Industry practice for BGP costs - one time or fixed/monthly?

Jimmy Hess mysidia at gmail.com
Sun May 27 16:54:31 UTC 2012


On 5/26/12, Matthew Palmer <mpalmer at hezmatt.org> wrote:
> On Sat, May 26, 2012 at 09:39:16PM -0400, Luke S. Crawford wrote:
>> On Sat, May 26, 2012 at 10:06:03AM +1000, Matthew Palmer wrote:

Whether $150/month or so just for BGP on a low-speed (sub-100M)
link is reasonable or not depends on the SP.
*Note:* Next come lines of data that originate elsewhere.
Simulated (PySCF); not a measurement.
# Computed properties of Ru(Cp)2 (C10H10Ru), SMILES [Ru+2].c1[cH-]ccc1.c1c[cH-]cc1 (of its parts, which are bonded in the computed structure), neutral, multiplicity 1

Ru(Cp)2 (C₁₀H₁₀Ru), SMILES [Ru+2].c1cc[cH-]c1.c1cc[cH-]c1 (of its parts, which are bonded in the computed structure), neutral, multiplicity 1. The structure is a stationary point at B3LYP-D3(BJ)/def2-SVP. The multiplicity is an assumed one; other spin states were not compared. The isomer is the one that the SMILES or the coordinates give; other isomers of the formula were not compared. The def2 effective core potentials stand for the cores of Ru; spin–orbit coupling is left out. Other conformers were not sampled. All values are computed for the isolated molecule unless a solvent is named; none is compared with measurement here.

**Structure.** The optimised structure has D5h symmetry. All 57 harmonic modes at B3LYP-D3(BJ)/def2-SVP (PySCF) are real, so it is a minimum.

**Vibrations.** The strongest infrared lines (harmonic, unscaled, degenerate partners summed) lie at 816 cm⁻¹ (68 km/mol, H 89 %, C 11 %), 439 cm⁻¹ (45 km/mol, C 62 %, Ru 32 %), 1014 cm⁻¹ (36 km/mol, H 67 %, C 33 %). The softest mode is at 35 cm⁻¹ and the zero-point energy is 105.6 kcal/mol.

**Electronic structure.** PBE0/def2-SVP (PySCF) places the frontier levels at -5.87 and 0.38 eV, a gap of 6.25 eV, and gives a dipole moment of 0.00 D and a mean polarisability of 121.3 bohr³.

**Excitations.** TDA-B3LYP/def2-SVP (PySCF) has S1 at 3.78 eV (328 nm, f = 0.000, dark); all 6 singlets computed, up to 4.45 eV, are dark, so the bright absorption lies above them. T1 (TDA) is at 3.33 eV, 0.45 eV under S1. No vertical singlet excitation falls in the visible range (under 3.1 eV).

If there is  1 BGP customer, YOU, or even 1 to 10 customers, then it
sounds reasonable to me; even downright cheap, when you consider
deploying a custom service may require additional training of support
staff, more required involvement of higher level network architects,
and  require additional review of future network changes.
And the don't know in advance how many times you will be calling in
about that BPG session,  and requiring assistance from an engineer
well-versed in BGP,  not just standard Frontline or 2nd level support
work.


>> > We pay what our providers think they can get away with.  Like most
>> > decisions, they're not based on any "technical logic", they're based on
>> Are you suggesting that you get worse service after you negotiate a
>> deal with a particular provider?
> To a certain extent, yes.  It has been my experience (from both the service
> provider and the customer point-of-view) that customers who aren't worth as
> much to a supplier don't get as much "love", because the cost of losing
> their business to a competitor is much less (or, in some cases, would be a
[snip]
An org that negotiated a lower price per service are not necessarily
"worth" less, because measurement of worth is complicated. Might
purchase more services, might require fewer support/"free consulting"
incidents,  caused by issues that have nothing in the service
provider's control, such as customer-owned router crashing; they might
have more associates that will listen to their recommendations about
who to buy service from..  too little love may get an influential "I
recommend against using this provider, because...."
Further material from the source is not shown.